Swedish meatballs and Billy bookcases: IKEA set to open a museum in Sweden
If flat-pack furniture and meatballs fried in butter is your thing – Sweden’s newest cultural attraction is going to be a must-see on your next trip to Scandinavia.
IKEA, the iconic furniture and home accessories brand, opens it official museum on 30 June. And it is housed inside the first ever IKEA store, at Älmhult in southern Sweden.
Fans of BILLY bookcases and KLIPPAN sofas now have the chance to see where it all began, where enterprising teenager Ingvar Kamprad first conceived the home-furnishing philosophy that would spread around the world, during the dark days of World War II.
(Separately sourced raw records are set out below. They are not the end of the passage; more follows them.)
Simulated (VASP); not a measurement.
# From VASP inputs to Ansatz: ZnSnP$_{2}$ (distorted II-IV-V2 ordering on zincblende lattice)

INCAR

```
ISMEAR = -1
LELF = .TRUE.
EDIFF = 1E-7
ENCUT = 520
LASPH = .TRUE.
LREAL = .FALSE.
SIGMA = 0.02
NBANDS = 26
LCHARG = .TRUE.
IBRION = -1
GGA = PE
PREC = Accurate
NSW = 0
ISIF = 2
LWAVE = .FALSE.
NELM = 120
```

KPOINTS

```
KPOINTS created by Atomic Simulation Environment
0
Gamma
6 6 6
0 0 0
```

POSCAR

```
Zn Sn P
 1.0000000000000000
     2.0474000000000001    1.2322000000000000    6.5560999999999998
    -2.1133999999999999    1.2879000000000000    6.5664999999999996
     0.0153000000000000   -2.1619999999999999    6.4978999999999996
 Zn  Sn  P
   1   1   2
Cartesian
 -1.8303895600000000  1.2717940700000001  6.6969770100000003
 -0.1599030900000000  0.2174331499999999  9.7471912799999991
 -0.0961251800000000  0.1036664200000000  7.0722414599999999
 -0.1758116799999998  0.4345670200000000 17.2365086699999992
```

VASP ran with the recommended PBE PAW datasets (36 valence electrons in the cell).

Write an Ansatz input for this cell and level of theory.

Kamprad started designing his furniture in 1943. But he didn’t actually sell his first piece until 1948 and the first store opened, in Älmhult, in 1953.
The IKEA founder is now 90 years of age and a multi-billionaire. And one of the most personal exhibits at the new museum is the original cigar-box where Ingvar kept the cash he received for selling his first few pieces of furniture.
Kamprad has always been known for being careful with his money, or as the IKEA founder said himself on his 80th birthday; “I'm stingy and I'm proud of the reputation”.
The founding father’s philosophy of letting nothing go to waste is reflected in the choice for the home of his company’s museum. The original store closed in 2012 when IKEA opened a new branch in Älmhult. But the building has now been painstakingly restored to its original condition, using the blueprints drawn up by the Swedish modernist architect Claes Knutson.
The museum is spread over a large warehouse space and features main exhibitions covering the history of the company and its products. It also includes (of course) a restaurant serving IKEA’s signature meatballs.
Museum director Carina Kloek-Malmsten says IKEA feels the moment is right; “After more than seven decades, there are of course plenty of stories, and we think it’s time for us to share them to the public”.
And while the exhibits range from the largest bookcases and sofas to the smallest kitchen utensils, pride of place goes to one tiny tool which will be familiar to anybody who has ever struggled to assemble flat-pack furniture – the original IKEA Allen-key from 1958.